How to determine what you should control and what isn’t yours to control.
Letting go is extremely challenging, I for one find it very difficult to not control every aspect of my life. For the past month, I have been working on knowing what I can control and how to let go of what I cannot control.
2 types of controlling personalities
First, let us explore 2 versions of controlling personalities.
1. MICROMANAGERS: Micromanagers are incapable of delegating tasks, they want to know every single detail of every task, incident, meeting etc. and when and if they do delegate tasks they spend so much time micromanaging that they miss the opportunity for someone else to shine.

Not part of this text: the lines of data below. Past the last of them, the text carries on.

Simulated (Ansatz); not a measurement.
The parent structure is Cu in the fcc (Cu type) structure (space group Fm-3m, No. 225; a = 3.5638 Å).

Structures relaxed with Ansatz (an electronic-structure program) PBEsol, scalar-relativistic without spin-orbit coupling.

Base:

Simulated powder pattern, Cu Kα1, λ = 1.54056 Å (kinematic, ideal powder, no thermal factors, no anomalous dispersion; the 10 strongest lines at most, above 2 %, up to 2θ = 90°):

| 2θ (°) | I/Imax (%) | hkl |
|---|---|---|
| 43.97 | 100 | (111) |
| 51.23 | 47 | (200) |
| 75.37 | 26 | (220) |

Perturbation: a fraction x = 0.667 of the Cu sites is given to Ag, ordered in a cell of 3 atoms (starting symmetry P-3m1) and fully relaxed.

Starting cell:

2. CHANGEMASTERS: Those that think they can change otherS, Most times when we try to control the actions of others or change them, we are really operating from a place of fear. We are operating from a place that says” if I control this person, I can prevent trouble or a disaster”. Now there are times when such action is required and appropriate, like holding on to your kids’ hands to prevent them from running into the street, or keeping all sharp objects locked up to prevent your kids from hurting themselves, or when you work in an environment where the patrons have a propensity to hurt themselves or others.
Know when to let go
The key in both instances is to determine, when control is appropriate and when you have to let go. So, how do you determine when to control and when to let go?
1. Determine what you have control over and CAN control.
This process requires patience and actively working on letting go. Get a small writing pad and every time you have an urge to react, respond or take care of something, write it down, create a running list for at least 2 weeks. At the end of each day, review each item,
a. Ask yourself, is this item worth responding to?
b. Am I the appropriate person to respond to this item or is it someone else’s responsibility?
c. If I am the appropriate person, can I delegate it to someone else?
d. Determine the fear factor driving your need to control.
e. Determine, how you can delegate the task if possible and still receive verifiable information to provide you with satisfaction.
Creating the list will help you to visualize the things you want to control and determine whether your time can be spent in a more productive way. Using this practice will over time enable you to let go, focus on what is important, delegate what isn’t your responsibility and empower others to strive for more.